March 28, 2024

In this episode guest host Seth Baker discusses the “what, why, and how” of Christian faith.

Listen to “Episode 127: The Big 3 Questions” on Spreaker.

Seth: Well a good day to you and thanks for joining us here on another episode of Veracity Hill where we are striving for truth on faith, politics, and society. Don’t adjust your computer screen just yet. Kurt did not get 10 times more handsome overnight. My name is Seth Baker and I am privileged to be the guest host on the program today. Without delaying, we’re just going to jump right into today’s topic which is the big three questions. There are three big questions that every Christian who’s seeking to possess an active and vibrant faith must be able to answer. Those questions are, “What do I believe?” “Why do I believe?” “How do I live it out?” In answering those questions satisfactorily, you’re going to find yourself possessing a more robust and coherent worldview. A worldview that can withstand the assaults of secularism and modernism that confronts the church in the West today. A worldview that can survive seasons of doubt and confusion that we all have and a worldview that motivates others to ask “Why are they so different from everyone else?” With all this said, let’s consider our first question on the table today. What do I believe? 
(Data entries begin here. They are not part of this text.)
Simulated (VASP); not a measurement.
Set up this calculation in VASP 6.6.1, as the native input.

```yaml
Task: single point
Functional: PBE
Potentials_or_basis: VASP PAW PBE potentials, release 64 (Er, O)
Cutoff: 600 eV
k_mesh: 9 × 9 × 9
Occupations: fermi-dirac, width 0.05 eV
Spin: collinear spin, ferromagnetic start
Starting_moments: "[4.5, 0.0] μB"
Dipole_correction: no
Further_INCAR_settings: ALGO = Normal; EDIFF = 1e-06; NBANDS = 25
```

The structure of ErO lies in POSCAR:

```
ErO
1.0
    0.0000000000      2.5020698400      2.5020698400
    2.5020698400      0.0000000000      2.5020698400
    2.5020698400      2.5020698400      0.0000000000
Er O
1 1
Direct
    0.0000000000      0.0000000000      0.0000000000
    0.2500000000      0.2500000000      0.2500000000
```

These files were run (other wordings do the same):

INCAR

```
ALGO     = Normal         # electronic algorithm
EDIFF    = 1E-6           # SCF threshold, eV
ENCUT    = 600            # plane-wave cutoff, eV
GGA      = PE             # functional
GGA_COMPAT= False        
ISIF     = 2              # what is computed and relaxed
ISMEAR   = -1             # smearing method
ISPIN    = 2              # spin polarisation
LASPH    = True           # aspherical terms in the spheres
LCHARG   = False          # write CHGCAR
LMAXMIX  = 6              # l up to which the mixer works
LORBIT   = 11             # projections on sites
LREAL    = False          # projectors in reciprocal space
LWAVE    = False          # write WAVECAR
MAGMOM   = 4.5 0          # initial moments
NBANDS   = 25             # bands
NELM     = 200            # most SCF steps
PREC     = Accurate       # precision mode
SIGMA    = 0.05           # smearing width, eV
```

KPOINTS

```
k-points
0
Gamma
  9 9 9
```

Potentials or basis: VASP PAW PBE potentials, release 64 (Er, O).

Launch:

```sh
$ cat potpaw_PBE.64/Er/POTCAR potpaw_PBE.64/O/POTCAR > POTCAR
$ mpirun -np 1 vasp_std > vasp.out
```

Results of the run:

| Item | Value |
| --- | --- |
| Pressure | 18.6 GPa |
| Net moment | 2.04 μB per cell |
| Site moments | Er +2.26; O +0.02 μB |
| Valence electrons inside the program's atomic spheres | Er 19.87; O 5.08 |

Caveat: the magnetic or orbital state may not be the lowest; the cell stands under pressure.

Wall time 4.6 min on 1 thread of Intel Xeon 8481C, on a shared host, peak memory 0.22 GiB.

Here’s some shocking news from a recent poll from Lifeway. Lifeway found that seven out of ten evangelical questions said that Jesus was the first being created by God. If anybody knows what that heresy is called, it’s Arianism. Right? Five out of ten said that the Holy Spirit was not a person, but a divine force of some kind kind of like Star Wars, the Force, which is exactly what the Jehovah’s Witnesses teach. Another five out of ten said that God accepts the worship of all religions which is a belief held by religious pluralists. Three out of ten indicated that the Holy Spirit is not equal with the other two persons of the Trinity. These, of course, are all damnable heresies, but that’s not the worst part. These people also said that the Bible was their highest authority, that evangelism was important for the Christian, and that faith in Jesus is the only way to God. All those things sound great. Right? Why would that be the worst part? The reason that it’s the worst part is because it reveals something terrible about the average evangelical mind and that is it’s a big jumbled mess of theological contradictions. The sad fact is that most Christians in America today really don’t have any idea what they believe and neither apparently do they really care about what they believe.

They might say that they believe that faith in Christ is the only way to Heaven or that Jesus is God or that God is a Trinity, but they immediately and even explicitly contradict that in the very next breath. This reveals the spiritual superficiality, immaturity, that characterizes so many Christian believers. This ignorance of basic Christian beliefs is rampant in many churches and while it would be very easy just to blame the collective church at large, one’s own growth and the knowledge of the faith is ultimately on the individual. It’d be very easy to chalk this up as saying it’s the church’s fault that I don’t know doctrine, I don’t know basic Christian beliefs, but ultimately the responsibility is upon the individual to learn the great things of God. You must, if you truly wish to be a person that loves God with their whole heart, mind, soul, and strength, be informed as to what the Bible in orthodox Christianity really teach. I challenge you, the listener, to diligently pursue the study of doctrine at the individual level. You may go to church every Sunday. You might even attend Sunday School and a midweek Bible study and that is all wonderful, highly encourage that, but understand that this is no substitute for personal study and research into the things of God. 

“But why study doctrine?”, you might be asking yourself. “I know it’s important, but why is it important exactly, and quite frankly, it sounds really boring. Studying doctrine? No, thank you.” I used to have those same thoughts, but life after high school changed my thinking significantly and we’ll kind of get to that a little later. Let me give you a couple of reasons why it’s important to study doctrine.

First of all, studying doctrine will give you a deeper appreciation for the faith. One of my favorite Christian philosophers/theologians, William Lane Craig, writes this: “In my own life, I can testify that after many years of study, my worship of God is deeper precisely because of and not in spite of my philosophical and theological studies. In every area I have intensely researched my appreciation of God’s truth and my awe of His personhood have become more profound. I am excited about future study because of the deeper appreciation I am sure it will bring me of God’s personhood and work.”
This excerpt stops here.